Remember that “read_excel”, the method that allows us to take input from an Excel spreadsheet and import it into Pandas as a data frame, works just like similar “read_” methods in Python. As such, its first argument can be:

  • A filename (string)
  • A file-like object, open for reading
  • A URL (string)

In the third case, Pandas retrieves the file and returns a new data frame. The file might be cached somewhere on your local system, but I’m not sure where that would happen, if at all. I love downloading data in this way, but if the file is large and you’ll be retrieving it frequently, then you should probably just put it onto your computer a single time and open it via a file path.

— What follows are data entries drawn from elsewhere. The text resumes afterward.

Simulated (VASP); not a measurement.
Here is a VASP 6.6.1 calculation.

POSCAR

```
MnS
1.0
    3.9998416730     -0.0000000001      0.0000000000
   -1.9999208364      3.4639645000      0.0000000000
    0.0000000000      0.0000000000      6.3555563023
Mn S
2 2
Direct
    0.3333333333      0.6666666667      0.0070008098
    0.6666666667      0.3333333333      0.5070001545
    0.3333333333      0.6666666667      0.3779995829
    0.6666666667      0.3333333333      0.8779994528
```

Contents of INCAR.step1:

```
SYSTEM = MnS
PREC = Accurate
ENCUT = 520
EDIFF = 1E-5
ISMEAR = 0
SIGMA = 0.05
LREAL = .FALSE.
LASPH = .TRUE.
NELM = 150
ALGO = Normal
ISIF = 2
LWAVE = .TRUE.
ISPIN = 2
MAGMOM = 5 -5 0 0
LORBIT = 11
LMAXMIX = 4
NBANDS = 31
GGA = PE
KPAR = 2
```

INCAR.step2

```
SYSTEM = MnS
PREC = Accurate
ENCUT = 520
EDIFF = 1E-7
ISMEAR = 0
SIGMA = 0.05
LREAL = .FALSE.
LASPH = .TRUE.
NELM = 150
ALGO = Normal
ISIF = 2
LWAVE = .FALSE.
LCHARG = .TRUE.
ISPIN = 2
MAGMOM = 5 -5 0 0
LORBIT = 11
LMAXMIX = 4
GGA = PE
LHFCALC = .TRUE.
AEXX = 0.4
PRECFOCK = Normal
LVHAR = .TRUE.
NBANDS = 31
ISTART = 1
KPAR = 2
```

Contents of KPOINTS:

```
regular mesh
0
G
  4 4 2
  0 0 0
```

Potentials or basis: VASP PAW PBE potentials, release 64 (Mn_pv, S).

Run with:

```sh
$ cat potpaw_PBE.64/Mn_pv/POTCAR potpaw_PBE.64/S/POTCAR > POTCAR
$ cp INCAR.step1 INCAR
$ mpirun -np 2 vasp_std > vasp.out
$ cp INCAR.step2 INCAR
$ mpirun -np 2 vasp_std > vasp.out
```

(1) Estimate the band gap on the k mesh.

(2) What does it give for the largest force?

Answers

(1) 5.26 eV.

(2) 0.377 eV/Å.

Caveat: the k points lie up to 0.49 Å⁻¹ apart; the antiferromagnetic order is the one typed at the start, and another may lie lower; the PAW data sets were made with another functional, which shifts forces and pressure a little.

I didn’t ask you to do this, because I didn’t think it would make much of a difference on a relatively small data set — but it’s usually a good idea to load only those columns you truly need into a data set. When loading via “read_excel”, you can pass the “usecols” keyword argument, giving it a list of strings, the names of columns you want to load. My code thus looks like:

df = pd.read_excel(url, 
    usecols=['Country name', 'year', 
             'Life Ladder', 'Freedom to make life choices'])

With this in place, we’re all set to answer my questions for this week!

The main measure in the World Happiness Report is known as "life ladder," where people are asked where they currently are, on a scale from 1 to 10 — where 10 is the happiest possible life. According to this measure in 2022, which 10 countries are happiest?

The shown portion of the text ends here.